So you see that the “moveChunk” command took nearly 1000 secs.

I many of my shard servers, I see following WiredTiger errors in the log:

{"t":{"$date":"2020-08-29T22:05:27.033+02:00"},"s":"E",  "c":"STORAGE",  "id":22435,   "ctx":"thread1","msg":"WiredTiger error","attr":{"error":95,"message":"[1598731527:33588][86:0x7fa900293700], log-server: __posix_std_fallocate, 58: /var/lib/mongodb/journal/WiredTigerTmplog.0000000007: fallocate:: Operation not supported"}}

Are these “fallocate” errors harmless or not ?

I see that this file is perfectly existing:

# pwd
# ls -ltr
total 20560
-rw------- 1 mongodb mongodb 104857600 Aug 30 15:59 WiredTigerPreplog.0000000007
-rw------- 1 mongodb mongodb 104857600 Sep  1 09:52 WiredTigerPreplog.0000000010
-rw------- 1 mongodb mongodb 104857600 Sep  1 17:45 WiredTigerLog.0000000997

Hi @Rob_De_Langhe

What are the vital statistics, OS, Mongo Version. And what is the filesystem type of /var/lib/mongodb/journal

df -T /var/lib/mongodb/journal

hi Chris,
thx a lot for your feedback.
The servers run Ubuntu 18, MongoDB 4.4.0, all inside LXC containers, 36 shards of 3 servers each.
The servers are nearly idling (some 10-15% busy CPU, several 10’s of GB RAM free).
The filesystems underneath the LXC containers (including their MongoDB directories) is ZFS.
I read about some issue with ZFS and the “fallocate” system calls to pre-allocate big files like those journal files.
So I am now gradually converting my servers away from ZFS and towards LVM/mdadm, very unfortunately because we will miss the flexibilities and ease of working with ZFS.
But still I suspect that the chunk inventory on my config servers is somehow corrupted, and no longer being updated efficiently with new moves (hence the dramatic delays, I think). Also new moves requests take very long time and then seem to be suddenly cancelled or skipped because they terminate without any message but still are not executed (as shown by “sh.status()” ).
Is this assumption possible? Is there some check that I could run to verify that all internal collections (like the chunks locations) are still consistent ?

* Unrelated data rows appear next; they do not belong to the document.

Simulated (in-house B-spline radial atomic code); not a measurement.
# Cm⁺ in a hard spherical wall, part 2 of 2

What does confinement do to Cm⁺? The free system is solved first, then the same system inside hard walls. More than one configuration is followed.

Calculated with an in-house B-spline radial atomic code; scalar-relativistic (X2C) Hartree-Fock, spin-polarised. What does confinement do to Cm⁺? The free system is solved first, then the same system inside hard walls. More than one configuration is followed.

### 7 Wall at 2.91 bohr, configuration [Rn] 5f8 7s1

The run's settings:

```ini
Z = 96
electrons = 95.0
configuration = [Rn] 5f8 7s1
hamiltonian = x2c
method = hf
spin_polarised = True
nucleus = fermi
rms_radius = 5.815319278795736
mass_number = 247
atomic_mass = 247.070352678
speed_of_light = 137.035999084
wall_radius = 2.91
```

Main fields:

thx again for any further feedbacks, mostly appreciated !

Hi Rob,

Did you have some progress since your last post ?

I’m facing the same kind of problem (on a lighter cluster : 2 replicated shards)
Due to massive delete and may be “bad” partition key, one of the shard was full of empty chunks.
After a merging procedure, the balancer started his job to balance the 2 shard.
During 24h, the moving time of the (~32->64m) chunk was not quick, but acceptable (something like 30").
Suddenly, in a couple of hours, the perf degraded, and now we need thousands of seconds to move a single chunk.
If we liberate the cluster from heavy RW load, it doesn’t change anything.

The only related traces are the _recvChunkStatus you see too.
We don’t see “fallocate” errors.

hi Franck, Chris,

still facing the same issue: chunk migrations run terribly slow, so slow that they do not complete entirely and thus we can not start loading data in MongoDB because the chunks are still on a single shard…

Performance wise, the underlying physical servers are nearly fully idle.
We migrated all the filesystems away from ZFS, and towards BTRFS, so ZFS not being supported by MongoDB should be no more possible cause.
No bad or suspicious logs are reported, just simply terribly slow (30 mins or more for 1 chunk).

After some hours, the shell session gets disconnected (too long busy, or idle). I re-launch the same chunk movements, and the same chunks that were reported during the previous attempt as having been moved, are being moved again ?!

-> how can we check what is happening during the chunk movements, which is delaying the progress?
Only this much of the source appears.